9 Secrets to First Dates for Men in Their 20’s That the Mainstream Media Does Not Want You To Know

A cursory look online will give young men a wide array of advice when it comes from dating, ranging from how to dress, the appropriate amount of eye contact to make during the date, and the etiquette when it comes to picking up the bill.

The one thing that it all has in common is that it is all a pysop.

In this article, we will debunk modern dating myths as we explain 9 fundamental tips that ensure a vibrant love life for all those who read. So, what are you waiting for, your table for 2 is below:

Tip #1: Dress to Impress

The above graph helps illustrate exactly what to wear, matching the caliber of venue to the caliber of jersey

This is a blanket question that does not have 1 clear answer, as fashion is not a one-size-fits all endeavor. I mean, where do you even begin?

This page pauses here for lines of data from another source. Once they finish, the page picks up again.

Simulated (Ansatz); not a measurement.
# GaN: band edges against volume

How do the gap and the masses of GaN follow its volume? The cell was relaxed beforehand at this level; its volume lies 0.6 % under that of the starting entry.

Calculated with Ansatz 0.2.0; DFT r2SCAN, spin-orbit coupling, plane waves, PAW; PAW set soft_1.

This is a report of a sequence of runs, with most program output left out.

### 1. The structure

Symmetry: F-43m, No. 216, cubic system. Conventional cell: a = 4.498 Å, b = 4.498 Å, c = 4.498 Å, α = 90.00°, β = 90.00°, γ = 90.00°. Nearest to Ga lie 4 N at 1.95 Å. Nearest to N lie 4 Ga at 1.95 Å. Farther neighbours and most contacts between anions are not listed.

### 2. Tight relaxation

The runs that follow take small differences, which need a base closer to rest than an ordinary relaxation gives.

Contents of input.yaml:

You could wear a Vince Carter purple Raptors throwback, but what does that say about you? You have good taste, but you’re no different from the other guys. So you wear a DeMar DeRozan purple Raptors throwback, but what does that say about you? You’re trying too hard to be different. Plus, to the untrained eye, there isn’t much of a difference between the two and, depending on the restaurant, a Raptors throwback jersey wouldn’t be appropriate; a Philadelphia Eagles Kelly Green might be better suited.

Think carefully about what you choose to wear in relation to the venue that you end up selecting, because you only get one first impression.

Tip #2: Show up 30 minutes early and get passive aggressively angry when she does not do the same

Time is money, and money is time. If you aren’t surrounding yourself with people that operate under that mindset, it is time to upgrade your network.

So put her to the test. Show up early. If she doesn’t see the value in that, it’s time to have a tough conversation. But you’re not crazy, you’re not going to confront a girl on a first date. So make subtle jabs:

When the waiter is standing there waiting for her to pick a dish: “Give her a minute, she’s not used to doing things on time”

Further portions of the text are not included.